The Union Government levies the Central Excise Duty, and the Constitution of India vests the power to levy such tax on the Central Government. Under entry number 84 of the Union List, the Constitution of India provides for levying excise duties on goods manufactured and produced in India under the seventh schedule. The central excise duty is levied on every produced well in India except:
- Alcoholic Liquor on human Consumption.
- Opium, Indian Hemp and narcotic drugs and narcotics
Features of Central Excise Duty
- It is an indirect tax.
- It is levied on all excisable goods produced in India. But, it does not include the goods produced in the special economic zones.
- The Central Excise Tariff Act, 1985, specifies the excisable goods.
- It is levied and collected uniformly throughout India and done per the provision of the Central Excise Act, 1944.
- Taxable events of the Central Excise is the manufacture or production of the goods.
- Though the taxable event is manufacture or production, the payment occurs when the goods are removed or cleared from the factory.
- The manufacturer of excisable goods pays the excise duty except in the case of reverse charge.
Types of Central Excise Duty
Basic Excise Duty
Basic Excise Duty is known as the Central Value Added Tax. This form of excise duty is on goods classified on the first schedule of the Central Excise Tariff Act, 1985. The duty is levied under section 3(1)(a) of the Central Excise Act, 1944. This duty applies to all goods other than salt.
Additional Excise Duty
As per the Additional Duties of Excise (Goods of Special Importance) Act, 1957, additional excise duty is levied on goods of high importance and some special category of goods.
Special Excise Duty
Special Excise Duty is levied on special goods classified under the Second Schedule of the Central Excise Tariff Act, 1985.
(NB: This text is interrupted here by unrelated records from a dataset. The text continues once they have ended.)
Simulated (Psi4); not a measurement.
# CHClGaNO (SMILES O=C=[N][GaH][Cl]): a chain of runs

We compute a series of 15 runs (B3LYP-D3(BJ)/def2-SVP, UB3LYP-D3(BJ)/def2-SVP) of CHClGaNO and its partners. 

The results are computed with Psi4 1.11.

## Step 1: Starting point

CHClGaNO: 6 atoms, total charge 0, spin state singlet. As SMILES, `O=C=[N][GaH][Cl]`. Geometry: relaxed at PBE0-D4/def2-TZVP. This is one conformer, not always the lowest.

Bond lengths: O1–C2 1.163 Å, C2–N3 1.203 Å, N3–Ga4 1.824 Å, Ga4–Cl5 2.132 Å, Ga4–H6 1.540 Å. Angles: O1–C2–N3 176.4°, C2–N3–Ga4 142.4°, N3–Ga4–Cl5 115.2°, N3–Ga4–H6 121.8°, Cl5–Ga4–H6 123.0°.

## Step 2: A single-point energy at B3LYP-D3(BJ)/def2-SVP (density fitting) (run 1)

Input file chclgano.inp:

Difference Between Excise Duty and Custom Duty
- The excise duty is the tax levied on items manufactured within the country’s boundaries. However, customs duty incorporates tax imposed on the goods imported from other countries or foreign territories.
- Excise duty is calculated by calculating the volume, numerical value and quality of the goods. The customs duty is calculated according to the assessable value of the products or goods.
- The manufacturer pays the excise duty, whereas custom duty is a tax paid by the company, firm, organisation or the person who buy goods or products from the importer.
Central Excise Act, 1944
The Central Excise Act 1944 got enacted to consolidate prior legislation that levied excise duty. The act was originally known as the Central Excise and Salts Act, 1944 and came into force on 28th February 1944. In 1996 the Central Excise and Salts Act, 1944, was renamed Central Excise Act, 1944.
The Objective of the Central Excise Act, 1944
The objective of the central excise act are :
- To collect the excise duty on manufactured goods.
- To reduce collection costs.
- To control wasteful expenditure.
- To avoid tax evasion by taking appropriate control measures.
- To promote industrial growth in the rural area.
- To support domestic industries.
- To collect high revenues.
Important Definition Under the Central Excise Act, 1944
- Adjudicating Authority: Section 2(a) defines Adjudicating Authority. It means a competent authority to pass an order or decision under Act. The Act does not include the Central Board of Excise or Customs constituted under the Central Boards of Revenue Act, 1963.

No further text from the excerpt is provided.